A new filing from Amplify Exchange Traded Funds indicates the firm will be changing the focus of its Amplify YieldShares Prime 5 Dividend ETF (PFV) from dividend ETFs to senior-loan closed-end funds.
Currently, PFV invests in five U.S.-listed dividend-focused ETFs chosen for the underlying index based on their yield, level of volatility and expense ratio. The new version will track an index of closed-end funds that invest in senior loans.
The selection universe for the revamped fund’s index includes all U.S.-listed closed-end funds that pay dividends and invest primarily in floating-rate senior loans or other forms of floating-rate debt. Among other requirements, it screens out funds with a three-month average daily value traded of less than $1 million, less than $100 million in assets under management (AUM) and less than a year left before their liquidation date.
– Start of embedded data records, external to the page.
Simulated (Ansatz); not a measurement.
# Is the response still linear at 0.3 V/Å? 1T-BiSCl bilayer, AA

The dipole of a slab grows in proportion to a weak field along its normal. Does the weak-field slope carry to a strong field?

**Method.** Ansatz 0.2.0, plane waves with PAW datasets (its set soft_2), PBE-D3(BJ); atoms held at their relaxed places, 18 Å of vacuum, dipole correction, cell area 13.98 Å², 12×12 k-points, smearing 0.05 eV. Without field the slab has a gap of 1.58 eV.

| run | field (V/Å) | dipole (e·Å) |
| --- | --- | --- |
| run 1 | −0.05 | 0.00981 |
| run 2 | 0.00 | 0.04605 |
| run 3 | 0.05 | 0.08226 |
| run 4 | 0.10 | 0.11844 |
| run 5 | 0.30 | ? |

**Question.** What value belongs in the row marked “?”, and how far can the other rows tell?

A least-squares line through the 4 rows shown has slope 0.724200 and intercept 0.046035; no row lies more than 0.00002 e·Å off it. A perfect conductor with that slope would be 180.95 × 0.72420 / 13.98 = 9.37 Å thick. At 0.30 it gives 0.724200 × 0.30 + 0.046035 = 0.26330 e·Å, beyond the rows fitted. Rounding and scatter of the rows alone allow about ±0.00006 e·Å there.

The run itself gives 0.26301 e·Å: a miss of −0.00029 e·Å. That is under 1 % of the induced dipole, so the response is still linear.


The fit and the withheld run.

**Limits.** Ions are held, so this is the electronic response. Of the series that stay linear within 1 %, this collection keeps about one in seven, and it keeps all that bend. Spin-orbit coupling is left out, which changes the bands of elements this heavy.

The funds remaining in the selection universe are then ranked based on distribution rate (40%), premium/discount rate (40%), total expense ratio (10%) and liquidity value (10%). The scores are used to determine a fund’s weighting in the index, with individual constituents capped at a weight of 15%, while all the components with less than $150 million in available float are capped at a combined weight of 30%.
The name and index change is expected to occur sometime around Aug. 29 of this year. PFV launched almost a year ago and has just $1.4 million in AUM.